Philadelphia inspectors step up the hunt for boring bugs

    Officials at the Port of Philadelphia have stepped up inspections for invasive insects that hitchhike to the United States in international cargo. Responding to an increased number of reports of wood-boring insects arriving in ports nationwide recently, Customs and Border Protection officials are now searching every shipping container that arrives at the Port of Philadelphia from China.

    Searching for a needle in a haystack

    Looking for a wood-eating beetle in a shipping container is a bit like a high-stakes search for a needle in a haystack.

    “They range in sizes, so you can find some really tiny ones and some really huge ones,” said Nurian Badillo, a U.S. Customs and Border Protection agriculture specialist. On a recent morning, Badillo crouched next to some two-by-fours, using a flashlight to scan methodically for evidence of wood-boring beetles.

    “We’re just sort of looking at all the wood, the crevices, anything that would lead us to thinking that something has been burrowing in the wood and hanging around there,” Badillo said.
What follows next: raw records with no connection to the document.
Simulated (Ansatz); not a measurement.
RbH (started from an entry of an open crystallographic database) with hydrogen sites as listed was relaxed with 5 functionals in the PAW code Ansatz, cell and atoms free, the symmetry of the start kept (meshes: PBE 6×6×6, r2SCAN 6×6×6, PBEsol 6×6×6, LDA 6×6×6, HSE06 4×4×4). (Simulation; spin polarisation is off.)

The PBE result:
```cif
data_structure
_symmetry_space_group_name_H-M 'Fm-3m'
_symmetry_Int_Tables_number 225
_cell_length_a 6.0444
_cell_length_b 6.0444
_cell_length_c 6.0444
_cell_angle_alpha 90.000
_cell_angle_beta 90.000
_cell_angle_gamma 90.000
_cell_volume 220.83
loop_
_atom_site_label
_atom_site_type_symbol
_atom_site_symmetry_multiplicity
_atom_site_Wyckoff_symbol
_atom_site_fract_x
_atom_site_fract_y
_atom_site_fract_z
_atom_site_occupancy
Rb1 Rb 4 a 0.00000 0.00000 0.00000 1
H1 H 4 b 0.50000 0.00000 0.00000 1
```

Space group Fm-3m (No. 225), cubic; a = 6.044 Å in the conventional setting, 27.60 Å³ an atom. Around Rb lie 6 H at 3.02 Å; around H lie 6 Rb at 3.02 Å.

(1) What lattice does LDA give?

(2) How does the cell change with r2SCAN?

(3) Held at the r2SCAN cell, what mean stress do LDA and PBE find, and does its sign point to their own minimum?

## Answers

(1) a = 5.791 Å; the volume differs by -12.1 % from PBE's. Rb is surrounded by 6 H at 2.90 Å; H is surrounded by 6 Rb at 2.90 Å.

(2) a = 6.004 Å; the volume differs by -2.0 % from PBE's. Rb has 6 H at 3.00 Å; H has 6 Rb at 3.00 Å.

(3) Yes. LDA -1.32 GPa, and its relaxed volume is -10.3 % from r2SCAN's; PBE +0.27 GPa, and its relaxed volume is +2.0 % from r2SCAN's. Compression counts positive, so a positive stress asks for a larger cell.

    She and three other officers were in a warehouse at the Gloucester Marine Terminal near Camden. They combed over wood packing material that was just unloaded from a shipping container of powdered magnesium from China.

    Badillo’s colleague, Gabor Magyar, took a hammer and chisel to a damaged piece of wood. He spotted some signs of bugs and checked to see if it was evidence of a live infestation, or just previous damage.

    “You have to be very careful,” Magyar said. “If there were insects in there you can easily mash them with a chisel, and the thing is they have to be found alive in order to take any kind of action.”

    ‘They don’t buy tickets’

    The most well-known species the team is looking for is the Asian Longhorn Beetle. It has led to the destruction of tens of thousands of hardwood trees in five states since it was discovered in Brooklyn in 1996.

    “It is a big problem,” said Elisandra Sánchez, with the Asian Longhorn Beetle Eradication Program in Rahway, N.J.

    “I can tell you in New Jersey, we have 729 infested trees that we removed, and as a preventative measure, we removed more than 21,000 high-risk trees,” Sanchez said.

    Sánchez said the last infestation in New Jersey was back in 2006, but a new infestation was found in Ohio just a few weeks ago.

    “These longhorn beetles don’t fly here, they don’t buy tickets. They burrow here, they hitchhike, and we’re here to stop it,” said Customs and Border Protection Chief Agricultural Specialist Hal Fingerman. For the past few months, Fingerman’s team has been closely examining every shipping crate coming from China, instead of just doing spot-checks as it did previously.

    This month they identified a species new to the U.S., the Mulberry borer.

    At the Gloucester terminal warehouse, two 2,000 pound bags of magnesium are being hoisted up to shoulder-height so officials can check the underside of a wooden pallet. Fingerman pointed to a black beetle less than an inch long. It was alive, which meant the whole shipment is out of compliance with regulations.

    “What we’re going to do now is close everything up, and re-export it,” Fingerman said.

    The entire 10-container, 200-ton shipment will either be sent straight back to China, or the cargo will sit in quarantine for weeks after the wooden pallets have been shipped back.

    In the past two months, half of the shipments searched in the Port of Philadelphia, around 50 shipping containers, have been rejected.

    Pennsylvania, bordered by infestation states of New Jersey and Ohio, is considered at high risk for an infestation of its own. According to officials, the best way for individuals to prevent the spread of invasive insects is to avoid transporting firewood from place to place. During summer campfire season, they advise to burn where you buy.